With SQLite, you would instead have one database (one file) per user as close to the user as possible that has all of the user's data and you would just read/write to that database. If your application needs to aggregate multiple user's data, then you use something like Litestream to routinely back it up to S3, then when you need to aggregate data you can just access it all there and use a distributed system to do the aggregation on the SQLite database files.
For example, one database per retail store with sharded customers, orders and inventory (most transactions involve one order of one customer fulfilled from that store) and a shared one with item descriptions and prices (modified, say, daily).
No it doesn't. What gave you that idea? You still have all "ACID guarantees" within each database.
>You can’t do cross-database transactions (to my knowledge),
That's true of most databases. If you have two apps and they use two different databases you won't have transactions across those two apps.
>which means you can end up with corrupted data during aggregations.
No, aggregations within each database work as you would expect.
>What am I missing?
As others have said, you use this pattern only if you don't intend to cross databases. By the way, in NoSQL databases like MongoDB, every document is its own little database so having a per user database is a massive upgrade over NoSQL.
- I was talking about ACID guarantees across databases (ie across users) - I was talking about aggregations across databases (ie across users)
Of course working inside one database works as you would expect it to. My point was that this pattern of database-per-user seems to be a totally different design than people have used with traditional n-tier designs.
Good point about NoSQL! But, wasn’t part of the reason MongoDB fell out of favor because it was lacking consistency?
With ActorDB, each shard (what it calls actors) is its own dedicated SQLite database (but efficiently colocated in the same block storage as all the others, so essentially a virtual database). The intention with the sharding is to allow data that logically belongs together to be stored and replicated together as a shard; for example, all of a single user's data. When you want to run an SQL query you tell it which shard to access (as part of the query), and it routes the request to the right server.
It has some pretty clever stuff to allow querying across multiple such "actors", so you can still get a complete view of all your data.

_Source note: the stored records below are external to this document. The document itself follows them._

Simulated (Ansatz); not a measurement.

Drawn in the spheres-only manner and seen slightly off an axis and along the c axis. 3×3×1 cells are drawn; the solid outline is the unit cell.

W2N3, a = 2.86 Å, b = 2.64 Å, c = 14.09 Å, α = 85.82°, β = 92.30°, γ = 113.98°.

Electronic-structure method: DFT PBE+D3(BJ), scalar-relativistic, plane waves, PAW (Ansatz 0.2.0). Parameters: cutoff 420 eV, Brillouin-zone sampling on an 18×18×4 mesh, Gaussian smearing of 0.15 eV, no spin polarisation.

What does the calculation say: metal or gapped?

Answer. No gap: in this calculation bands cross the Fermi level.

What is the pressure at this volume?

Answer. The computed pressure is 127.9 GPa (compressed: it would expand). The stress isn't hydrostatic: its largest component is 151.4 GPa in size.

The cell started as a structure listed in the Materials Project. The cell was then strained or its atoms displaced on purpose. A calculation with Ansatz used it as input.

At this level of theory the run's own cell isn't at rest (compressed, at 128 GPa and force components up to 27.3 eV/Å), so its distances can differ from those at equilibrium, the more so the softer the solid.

Sadly, I don't think it's maintained anymore. Last commit was in 2019.
For a project I currently have, I am parititioning not only the database but also the software for each "customer" (let's call them that for now), so basically I have my single-threaded Python application that uses SQLite and put that in a container with Litestream and run one of those containers for each customer on one or more kubernetes clusters or on anything else that runs a container (or you can run the software directly). Then you can take the data from one to N of those customers and aggregate it and process it for monitoring and central configuration control and backup with another bit of software that does a distributed query on the S3 data that Litestream is saving. I can also control several of the systems in a coordinated way, if needed, by linking them together in a configuration file and letting them elect a leader that will be the central point of contact for a source of "work" (let's call it that for now) and then that leader can notify the other instances of the work to be done and help to dole out that work in a reasonable manner based on the resources and capabilities of the aggregation.
A few similar projects I worked on that were centralized were a huge mess in both the database and the codebase due to trying to do the same thing for thousands of customers with several dozen horizontal-scaling services that had to be coordinated. In my system, I just write one single-threaded bit of software that does the whole thing, but just for one customer at a time, so the whole system is horizontally scaleable instead of just each service within the system. I can still do the same things to aggregate data from the individual customer software units, and as described above I can still add coordination features for groups of individual customer units, so there is no loss in features, but the whole system is simple to reason and think about with none of the usual synchronization pitfalls you get in the usual distributed system.